Hundreds of foreigners yesterday lined up in Pyongyang’s Kim Il-sung Stadium for the city’s annual marathon, the highlight of the tourism calendar in North Korea.
The 40,000-plus capacity ground was packed for the event, the crowd warmly applauding as the runners gathered on the artificial pitch, with portraits of North Korea’s founding father Kim Il-sung and his late son and heir Kim Jong-il smiling down from the roof.
The event is part of the commemorations for Kim Il-sung’s birthday on April 15, 105 years ago, and a row of dignitaries was in attendance — at least four of them in military uniform.
Photo: AP
About 2,000 people entered the event, more than half of them foreigners — mostly Europeans and other Westerners.
They took part even though North Korea is under multiple sets of UN sanctions over its nuclear and ballistic missile programs, and Washington is diverting a carrier strike group toward the Korean Peninsula as tensions mount.
“It’s a bit surreal, where we are,” said Irishman Richie Leahy, 35, who likes holidays that are “more of an adventure.”
Photo: AP
“This just ticked all the boxes,” he said. “I took part in a sporting event in North Korea: it’s not something that everyone can say.”
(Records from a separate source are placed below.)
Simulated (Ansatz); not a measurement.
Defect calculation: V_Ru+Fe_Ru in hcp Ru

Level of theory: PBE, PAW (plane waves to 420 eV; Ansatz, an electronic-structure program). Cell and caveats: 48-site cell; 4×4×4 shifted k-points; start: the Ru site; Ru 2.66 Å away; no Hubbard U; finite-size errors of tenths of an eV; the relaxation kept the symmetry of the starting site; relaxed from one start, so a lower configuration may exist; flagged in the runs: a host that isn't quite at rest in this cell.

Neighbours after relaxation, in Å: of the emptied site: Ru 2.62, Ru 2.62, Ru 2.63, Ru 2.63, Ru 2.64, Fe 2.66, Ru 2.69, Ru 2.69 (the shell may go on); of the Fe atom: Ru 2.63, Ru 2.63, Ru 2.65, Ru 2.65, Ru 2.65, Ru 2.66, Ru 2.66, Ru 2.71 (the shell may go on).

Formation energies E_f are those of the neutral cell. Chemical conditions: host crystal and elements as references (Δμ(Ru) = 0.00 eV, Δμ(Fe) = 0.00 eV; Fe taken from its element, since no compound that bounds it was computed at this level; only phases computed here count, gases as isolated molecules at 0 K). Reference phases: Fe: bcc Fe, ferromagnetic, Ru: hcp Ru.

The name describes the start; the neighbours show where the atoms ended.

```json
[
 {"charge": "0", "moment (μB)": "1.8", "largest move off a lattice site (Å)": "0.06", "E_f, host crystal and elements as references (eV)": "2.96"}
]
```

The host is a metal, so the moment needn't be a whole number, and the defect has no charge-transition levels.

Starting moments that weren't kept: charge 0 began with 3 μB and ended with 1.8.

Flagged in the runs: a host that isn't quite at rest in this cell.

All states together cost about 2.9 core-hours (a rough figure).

Soon after the start the course passed an obelisk declaring “The great leaders Kim Il-sung and Kim Jong-il will always be with us.”
The runners made their way on past city landmarks including Kim Il-sung Square and Mansu Hill Grand Monument, where giant bronze statues of the two men gaze out over the capital.
Local runner Pak Chol, 27, established a commanding lead in the men’s race several kilometers out and recorded his third victory in the event in two hours 13 minutes and 56 seconds.
His compatriot Jo Un-ok was the first woman across the line in two hours 29 minutes and 23 seconds.
Despite the geopolitical tensions — only last week the UN Security Council condemned North Korea’s latest missile launch — knots of spectators gathered along the route, cheering the runners on and exchanging high-fives with them.
Spontaneous encounters with North Koreans are normally rare on visits to the Democratic People’s Republic of Korea (DPRK), as the country is officially known.
“Really being with people, greeting them, touching them. It’s really quite something,” said Soleiman Dias, an international school admissions director from Fortaleza in Brazil, who described the run as “the experience of a lifetime.”
American artist Tamara Bedford added: “To have so many people here to watch all of us is really an honor.”
Critics say that tourism to North Korea helps to bolster a regime accused of widespread human rights abuses as well as its weapons ambitions, which include developing a missile capable of delivering a nuclear warhead to the continental US.
Among a host of measures, the UN sanctions include a cap on coal exports, by far the North’s biggest foreign currency earner, but do not directly ban tourism.
The US Department of State “strongly urges” its citizens to avoid all travel to North Korea on its Web site, urging would-be visitors to “consider what they might be supporting.”
Nick Bonner, director of Koryo Tours, a specialist agency which has the exclusive rights to bring Europeans and other Westerners to the marathon, estimates that, excluding visitors from China — North Korea’s sole ally and main business partner — the country receives only anout 5,000 tourists a year.
That means the marathon accounts for nearly one-fifth of them.
After costs, a portion of visitors’ funds will end up in the government’s hands, he said, but added: “If you are trying to run a country on that amount it wouldn’t last you a day.”
“For over 20 years I have seen what [effect] engagement has had and I’ve also been told by Koreans living in the country that they want what we do, they want film, they want to do sports exchange,” Bonner said. “It’s not just them understanding us, but it’s also us understanding them.”
“The Western media’s portrayal of these places is different than the reality on the ground,” said Bedford, who is based in Beijing.
“That’s one reason I wanted to come here, as much as my government says not to. I didn’t do it in defiance, but I just wanted to experience it first-hand myself,” she said.